Justice and Peace: A Call to Local and Global Community
A full conference schedule will be available by July 15 at www.wilmington.edu/the-wilmington-difference.
- The 40th Anniversary Conference of the Peace Resource Center at Wilmington College
- Thursday and Friday, Septemeber 10-11, 2015
- Wilmington College, Wilmington, Ohio
- Keynote Speaker: Norma Field, Robert S. Ingersoll Professor Emerita, University of Chicago, "How Can We Say and Mean Peace Today"
- Plenary Speaker: Elyssa Faison, Associate Professor of Japanese History, University of Oklahoma, "Barbara Reynolds, Hiroshima, and the Origins of Transnational Anti-Nuclear Movement"
- Plenary Speaker and Community Activist: Kazu Haga, Coordinator, East Point Peace Academy, "A Study in Kingian Non-Violence for Social Justice Movements"
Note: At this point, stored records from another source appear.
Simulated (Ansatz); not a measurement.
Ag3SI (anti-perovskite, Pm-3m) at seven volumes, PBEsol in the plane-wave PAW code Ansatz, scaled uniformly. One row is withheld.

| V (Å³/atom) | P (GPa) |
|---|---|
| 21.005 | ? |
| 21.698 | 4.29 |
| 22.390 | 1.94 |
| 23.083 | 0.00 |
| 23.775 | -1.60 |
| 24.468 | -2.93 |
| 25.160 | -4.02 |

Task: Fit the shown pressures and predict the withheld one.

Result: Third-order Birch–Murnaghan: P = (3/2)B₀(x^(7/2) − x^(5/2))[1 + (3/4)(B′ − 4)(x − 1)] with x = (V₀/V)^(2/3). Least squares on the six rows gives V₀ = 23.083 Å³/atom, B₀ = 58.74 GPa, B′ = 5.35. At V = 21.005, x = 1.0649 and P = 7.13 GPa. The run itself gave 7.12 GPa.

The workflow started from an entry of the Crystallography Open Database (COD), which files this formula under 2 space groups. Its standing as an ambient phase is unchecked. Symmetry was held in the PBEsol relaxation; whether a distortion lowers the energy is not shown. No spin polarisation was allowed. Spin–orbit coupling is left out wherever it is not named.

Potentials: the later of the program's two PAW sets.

About the Peace Resource Center
Founded in 1975 by the Quaker peace activist Barbara Reynolds (1915-1990), the Peace Resource Center (PRC) at Wilmington College creates a vital connection between the campus community and efforts toward non-violence, social justice, and global peace. Barbara Reynolds worked ceaselessly to create a world free of nuclear weaponry and war and to help atomic bombing survivors share their stories of the hopelessness of military conflict. In the late 1950s, Barbara and her family became icons of the global peace and antinuclear movement after sailing their yacht, the Phoenix of Hiroshima, into a US nuclear test site next to the Bikini Islands in the Pacific Ocean. Currently, the PRC develops events and programming that encourages dialogue on the Wilmington College campus about how to resolve conflict non-violently from the personal to the global level. The PRC assists faculty and students in creating student-led projects, internships, and local/global collaborations so that Wilmington College and its local region can become an even greater part of a global community of peace. In addition, the PRC is the home of the unique archive, the Hiroshima and Nagasaki Memorial Collection. Scholars throughout the country have visited the PRC to utilize this vast collection of materials for their research on the atomic bombings of Hiroshima and Nagasaki. Together with its non-violence, social justice, and global peace programming, as well as its priceless archive and collection of historical documents, the Peace Resource Center is a unique space that promotes and affirms peace as a core value of the Wilmington College mission.
About Wilmington College
This anniversary conference will be held at Wilmington College in Wilmington, Ohio, a small liberal arts college founded in 1870 by the Religious Society of Friends. As an academic community, Wilmington College is rooted in historic Quaker values that include integrity, service, simplicity, equality, peace and social justice, and respect for all persons. These values motivate those who learn and work at Wilmington College to make positive contributions to their professions and their communities.